The fierce weekend nor'easter that pounded Long Island may be history, but that doesn't mean we're out of the woods yet.
The National Weather Service has issued a coastal flood advisory - in effect from 10 a.m. to 2 p.m. Monday, then again from 7 p.m. Monday until 2 a.m. Tuesday - due to "increased tidal piling" and tides that, in many places, will be at least 2 feet above normal, officials said.
"A combination of strong northeast flow and a persistent strong southeasterly swell will result in increasing tidal piling along the coasts," the weather service said in the advisory.
Forecasters predict steady winds of from 20 to 22 mph in the area Monday with rainfall of a quarter-inch. Overcast skies and light rains are likely into Tuesday before skies clear Tuesday night and sunshine returns Wednesday.
And current conditions continued to make life difficult for Long Islanders on Monday.
While anticipated major morning rush-hour delays on the Long Island Rail Road were averted when emergency crews were able to pump water out of a flooded westbound East River tunnel, Long Island roads remained slick and treacherous, with flooding in some areas. There were significant delays reported at LaGuardia Airport, with smaller delays expected throughout the day at other area airports.
The Long Island Power Authority reported more than 66,000 power outages at 9 a.m. Monday - including more than 3,500 customers still without power in Oceanside; more than 3,000 without power in Island Park and Copiague; more than 2,000 without power in Baldwin, Massapequa, Rockaway Beach, Far Rockaway and West Babylon; and more than 1,000 without power in Atlantic Beach, Bay Shore, Bellmore, East Massapequa, Lindenhurst, Merrick, Seaford, South Valley Stream, Valley Stream, Wantagh, West Islip and Woodmere.

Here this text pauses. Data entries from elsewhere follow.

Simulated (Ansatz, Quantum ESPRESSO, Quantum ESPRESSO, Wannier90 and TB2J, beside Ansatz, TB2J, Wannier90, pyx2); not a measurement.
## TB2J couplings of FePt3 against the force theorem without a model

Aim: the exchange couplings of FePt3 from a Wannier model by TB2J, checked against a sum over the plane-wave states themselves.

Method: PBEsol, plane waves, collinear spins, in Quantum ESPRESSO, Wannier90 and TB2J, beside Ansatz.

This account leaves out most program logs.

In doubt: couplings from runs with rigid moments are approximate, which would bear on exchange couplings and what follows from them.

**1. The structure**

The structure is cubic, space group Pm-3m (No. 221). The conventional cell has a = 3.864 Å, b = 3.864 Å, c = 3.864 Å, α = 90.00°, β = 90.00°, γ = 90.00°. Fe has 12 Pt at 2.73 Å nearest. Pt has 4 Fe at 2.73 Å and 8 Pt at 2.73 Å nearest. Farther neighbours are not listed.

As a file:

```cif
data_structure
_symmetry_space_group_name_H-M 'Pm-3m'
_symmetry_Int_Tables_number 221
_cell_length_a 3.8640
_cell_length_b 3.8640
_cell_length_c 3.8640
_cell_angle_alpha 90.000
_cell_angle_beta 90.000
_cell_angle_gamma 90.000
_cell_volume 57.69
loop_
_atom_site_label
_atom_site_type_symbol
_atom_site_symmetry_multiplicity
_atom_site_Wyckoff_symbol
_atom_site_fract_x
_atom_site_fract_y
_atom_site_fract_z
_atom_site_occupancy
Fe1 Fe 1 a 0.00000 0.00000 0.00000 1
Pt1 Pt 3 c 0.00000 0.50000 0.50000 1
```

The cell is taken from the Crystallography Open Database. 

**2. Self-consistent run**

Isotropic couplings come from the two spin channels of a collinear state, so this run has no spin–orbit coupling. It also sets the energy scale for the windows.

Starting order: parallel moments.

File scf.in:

A LIPA spokeswoman said more than 1,500 emergency workers were out in the field trying to restore power.
It was unclear Monday how current weather conditions would affect the ability of those workers to restore outages, and if the wet, soggy ground and gusting winds would lead to additional downed trees, utility poles and wires, or if the crews would be able to make decent progress despite ongoing challenging conditions.